Tuesday, September 24, 2013
I'm participating in a Day of the Dead art swap over at Mother Henna.
I'm a super type A and it is really hard for me to let go and let the art magic happen. However, I discovered two things. One, I'm becoming obsessed with Day of the Dead. A day to remember and celebrate our loved ones? Bring it on. And, Two, I really love collage. I mean, I love it. I especially like cutting out words from magazines and watch as a message from the universe appears to me.
I made these personal shrines. They are inspired by the tin 'nichos' in Latin American culture where you make a tiny shrine featuring a symbol or item that is special to you. They use mason jar lids since mason jars are all hip and in style right now. Also cheap. And now that I've started I can't stop. I want to make a million of them. My son is getting baptized this weekend (at the age of 8, it's a big deal) and I want to make a little shadowbox shrine to commemorate that. I want to make one with my great grandmother's photo and her broach I have. I want to make one to honor Gabriel with his sandname photo and some shells and a little bottle of sand.
Here are a few photos from the ones I made from the swap- I kept my two favorite. The red one that says, "Dream" and one not pictured that says, "Discover the Path"
Collage. Who knew?
I worked in the children's section at Borders Books for about 15 years and sold many many copies of this book: Love You Forever by Robert Munsch. I cringed a little bit every time I did. You either love this book or you hate it. I admit, I was a hater.

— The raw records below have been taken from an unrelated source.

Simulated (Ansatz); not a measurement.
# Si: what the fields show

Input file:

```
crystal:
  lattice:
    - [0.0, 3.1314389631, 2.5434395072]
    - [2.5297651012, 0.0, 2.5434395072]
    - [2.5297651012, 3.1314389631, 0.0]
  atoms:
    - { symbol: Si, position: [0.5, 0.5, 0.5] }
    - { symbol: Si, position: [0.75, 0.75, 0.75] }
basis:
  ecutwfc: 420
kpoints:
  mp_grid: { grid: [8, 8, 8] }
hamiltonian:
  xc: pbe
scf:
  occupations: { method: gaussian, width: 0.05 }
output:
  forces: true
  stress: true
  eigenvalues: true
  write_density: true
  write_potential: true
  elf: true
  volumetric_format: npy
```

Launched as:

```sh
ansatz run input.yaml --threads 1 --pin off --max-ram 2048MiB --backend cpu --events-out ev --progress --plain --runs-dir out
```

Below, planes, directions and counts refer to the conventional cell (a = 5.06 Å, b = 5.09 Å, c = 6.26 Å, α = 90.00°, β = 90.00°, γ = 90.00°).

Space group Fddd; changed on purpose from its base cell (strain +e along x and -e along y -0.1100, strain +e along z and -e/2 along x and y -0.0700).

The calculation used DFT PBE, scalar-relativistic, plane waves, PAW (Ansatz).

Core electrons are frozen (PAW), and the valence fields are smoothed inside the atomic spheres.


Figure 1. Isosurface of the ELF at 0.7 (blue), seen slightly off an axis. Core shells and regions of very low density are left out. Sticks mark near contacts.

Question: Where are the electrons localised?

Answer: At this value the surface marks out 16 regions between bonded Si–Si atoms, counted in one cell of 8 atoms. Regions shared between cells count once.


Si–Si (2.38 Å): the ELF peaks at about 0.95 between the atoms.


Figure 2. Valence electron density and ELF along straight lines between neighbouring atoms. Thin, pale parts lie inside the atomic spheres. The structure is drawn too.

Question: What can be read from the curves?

Today I found out the story BEHIND this book. From Robert Munsch's website
Love You Forever started as a song.
“I’ll love you forever,
I’ll like you for always,
as long as I’m living
my baby you’ll be.”
I made that up after my wife and I had two babies born dead. The song was my song to my dead babies. For a long time I had it in my head and I couldn’t even sing it because every time I tried to sing it I cried. It was very strange having a song in my head that I couldn’t sing.
For a long time it was just a song but one day, while telling stories at a big theatre at the University of Guelph, it occurred to me that I might be able to make a story around the song.
Out popped Love You Forever, pretty much the way it is in the book.
Knowing that, now I know I really will never be able to read this book again. But you can bet I will be squeezing my kids extra tight.